In development, this core is expressed as a minimal executive control program enabling children to manage cycle-specific representations. Specifically, in the episodic cycle, the program allows the infant to represent and handle episodic action sequences joining attractive environmental stimuli with the infant’s actions. In the cycle of realistic representations, the executive program allows the toddler to focus on pairs of representations (e.g. day–night) and map them onto respective responses (e.g. day–dark; night–light) in accordance with a rule indicating that the pairing is under mental control rather than automatic association. This ability is made evident in several achievements of this age group where children connect distinct knowledge states with corresponding representations, as in the theory of mind (Wellman 1992) or appearance–reality distinction tasks (Flavell et al. 1995). In the cycle of rule-based representations, the program allows children to mentally search mental spaces, shift between them, (e.g. say first all fruits coming in your mind, then all furniture, then all animals), and operate on them (e.g. say all round fruits, then four-legged furniture, then two-legged animals). The flexibility in searching representational spaces and aligning them to rules is made evident in n-back or backward-digit span tasks requiring a reorganization of information in WM, scan n-dimensional, Raven-like matrices in order to decipher their relation, or properly arrange problem-solving steps in various mathematical problems. This form of attentional control enables the specification of commonalities of representations and their reduction into a representational token that may be mentally handled as such. This seems to be a prerequisite of inferential control that dominates in the next cycle.

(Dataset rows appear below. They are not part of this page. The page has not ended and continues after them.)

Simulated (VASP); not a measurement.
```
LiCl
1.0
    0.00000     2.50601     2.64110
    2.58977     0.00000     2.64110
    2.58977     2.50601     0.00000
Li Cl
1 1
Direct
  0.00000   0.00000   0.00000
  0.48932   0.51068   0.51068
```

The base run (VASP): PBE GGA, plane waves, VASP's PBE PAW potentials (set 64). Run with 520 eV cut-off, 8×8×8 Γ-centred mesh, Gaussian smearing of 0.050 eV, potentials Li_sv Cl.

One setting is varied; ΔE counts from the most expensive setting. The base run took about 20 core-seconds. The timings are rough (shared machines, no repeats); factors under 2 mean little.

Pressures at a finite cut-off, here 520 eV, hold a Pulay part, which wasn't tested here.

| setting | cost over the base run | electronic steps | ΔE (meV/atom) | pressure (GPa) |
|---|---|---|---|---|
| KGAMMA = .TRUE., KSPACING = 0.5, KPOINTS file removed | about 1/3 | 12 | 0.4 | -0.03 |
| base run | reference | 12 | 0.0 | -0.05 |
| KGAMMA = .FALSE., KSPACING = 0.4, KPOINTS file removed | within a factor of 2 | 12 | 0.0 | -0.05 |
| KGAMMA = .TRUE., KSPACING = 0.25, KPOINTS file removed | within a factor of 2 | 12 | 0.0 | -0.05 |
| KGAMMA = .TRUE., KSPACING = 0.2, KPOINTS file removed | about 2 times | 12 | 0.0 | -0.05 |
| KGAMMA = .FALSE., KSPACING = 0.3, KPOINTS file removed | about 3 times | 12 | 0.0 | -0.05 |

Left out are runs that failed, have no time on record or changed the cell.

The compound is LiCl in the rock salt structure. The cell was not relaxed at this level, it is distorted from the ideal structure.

Therefore, it seems that there is a developmental snowball effect in the expansion of the AACog core. That is, there is a functional upgrading of this core in each phase such that newfound processes in each next phase sit on the processes acquired in the previous phase and become integrated with them into a smoothly running whole. Changes occur in two dimensions: the nature of representations that are possible with advancing age and the awareness and ensuing control of representations that are available to the individual. In other words, epigenetic interactions transform the mind into a powerful representational machine capable of creating and using complex abstract representations, in the service of different domains of knowledge. Our training study of deductive reasoning showed that self-awareness of logical schemes is crucial in the creation of abstract logical patterns of inference (Christoforides et al. in press). These results suggest that cognizance and second-order reasoning go together (Zelazo 2004). Thus, each of the four cycles is a dynamic state of functioning at both the mental and the brain level. At the mental level, each state may be characterized in terms of representational priorities and AACog (e.g. inferential) possibilities. Changes in cognitive efficiency and WM reflect, rather than cause, representational and control changes.

Domains of reasoning and knowledge emerge from the functioning of the AACog mechanism because alignment of related items (by nature or the environment) is more likely than alignment of non-related items. Cognizance enables revisiting and revising alignments, strengthening domain-specificity. With development, these core processes are elevated into domain-specific operations, such as mental rotation in spatial reasoning, sorting in categorical reasoning, arithmetic operations in quantitative reasoning, hypothesis testing in causal reasoning, and moral reasoning in social interaction. We showed above that working memory as a storage capacity is not a major factor in transitions. Working memory appears to be a major factor to the extent that it carries reflective and metarepresentational processes in the handling of information and inference (Demetriou et al. submitted). This assumption may highlight why relational complexity may be a factor in the transcription of the core in each cycle to domain-specific programs. According to Halford et al. (1998), relational complexity refers to the minimum number of relations that define a concept. For instance, the relational complexity of transitivity is three dimensions because to conceive of it one must hold in mind two relations (e.g. A > B; B > C) and map them onto a third relation (A ? C). Thus, relational complexity reflects limitations in combinativity and generativity that may be used to implement the executive core of a cycle into the rules underlying various domains. Examples are the rules of inductive or deductive reasoning (Christoforides et al. in press), algebra in mathematics, hypothesis testing and experimentation in scientific thought, etc.

Cognizance may be called upon to contribute to decision making in concern of the kind of criteria or process needed. Our learning studies showed that reasoning develops when cognizance processes are directly trained to be explicitly handled during inference. The study focusing on learning deductive reasoning showed that awareness of logical schemes, the mapping of each with its logical implications, and their metarepresentation were important for mastering reasoning. The study focusing on mathematics showed that learning may affect the AACog core and parameters of its efficiency, such as WM and attention control. However, both studies showed that there is a ceiling to how far learning gains can go which relates to the representational possibilities of the affected. Obviously, this model has several implications for education (Demetriou et al. 2011) and brain science (Demetriou et al. in press) which are discussed elsewhere.